Peoples State Bank of Francesville
From: Roger Cummings
Sent: Thursday, August 26, 2004 10:12 AM
To: Regulatory Comments FRB; Comments; regs.comments@occ.treas.gov;
regs.comments@ots.treas.gov
Subject: EGRPRA
Regulators,
I would greatly appreciate an honest effort to reduce regulations.
I am the president of a small bank in rural Indiana, $139,000,000.
Regulations have reduce our efficiency greatly. We spend resources,
both financial and personnel, to make sure we aren't going to violate
some regulation knowing full well that we will because there are
so many and they are so complicated. The government bureaucrats
think that this regulation won't cost much. Maybe individually
they don't but they add up quickly.
We are in the process of mailing out our annual privacy notice
that nobody reads. We are a small institution that mailed our 5,845
notices. Postage, printing cost, envelopes, mailing labels and
staff time cost us about $5,000 or almost $1 per notice. Take that
times the number of notices sent by all banks, how about all those
required to send notices. Now, how many notices does the consumer
read from their credit card companies, banks, insurance companies,
investment providers etc. This is one of the most costly regulations
that provides very little return. It would seem that if we provide
the notice to a customer once and anytime we changed our policy
we provided a new notice. If we made the notice available upon
request that should provide sufficient opportunity to review it.

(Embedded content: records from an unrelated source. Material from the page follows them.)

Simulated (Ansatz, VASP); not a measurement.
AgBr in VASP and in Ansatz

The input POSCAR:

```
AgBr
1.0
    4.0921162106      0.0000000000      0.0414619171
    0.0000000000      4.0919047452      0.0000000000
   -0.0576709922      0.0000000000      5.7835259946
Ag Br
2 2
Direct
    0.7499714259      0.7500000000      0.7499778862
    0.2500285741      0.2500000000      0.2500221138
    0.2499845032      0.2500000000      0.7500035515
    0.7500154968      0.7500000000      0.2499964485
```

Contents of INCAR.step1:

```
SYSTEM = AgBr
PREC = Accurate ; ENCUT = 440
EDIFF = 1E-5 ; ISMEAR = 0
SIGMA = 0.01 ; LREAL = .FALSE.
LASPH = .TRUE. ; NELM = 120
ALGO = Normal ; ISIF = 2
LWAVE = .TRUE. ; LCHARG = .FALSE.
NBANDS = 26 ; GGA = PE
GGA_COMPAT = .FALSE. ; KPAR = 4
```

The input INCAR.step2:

It is posted on our web site also.
Take a mortgage loan file and see how many documents are required.
First, consumers have no idea what the file contains and just sign
were ever they are required to. It would make sense to consolidate
and better yet eliminate some of the documents. Regulations are
added and changed which cost the bank and the consumer. We now
charge $250 to process a mortgage loan. That is to cover mostly
the compliance costs and that doesn't include the flood determination
for property no where near a river or a flood area. Every mortgage
pays $18 for a flood determination when we would have to go back
to Noah's time to flood that property.
We just had our CRA examination. The examiner said that a community
bank would have a difficult time receiving an outstanding rating
because we have to prove that we actively have programs for low
income areas. It doesn't matter that our loan portfolio reflects
that we loan in all areas and are serving our communities. That
we have staff involved in community organizations etc. It matters
how much we spend on programs for window dressing to make it look
like we are doing things specifically for CRA.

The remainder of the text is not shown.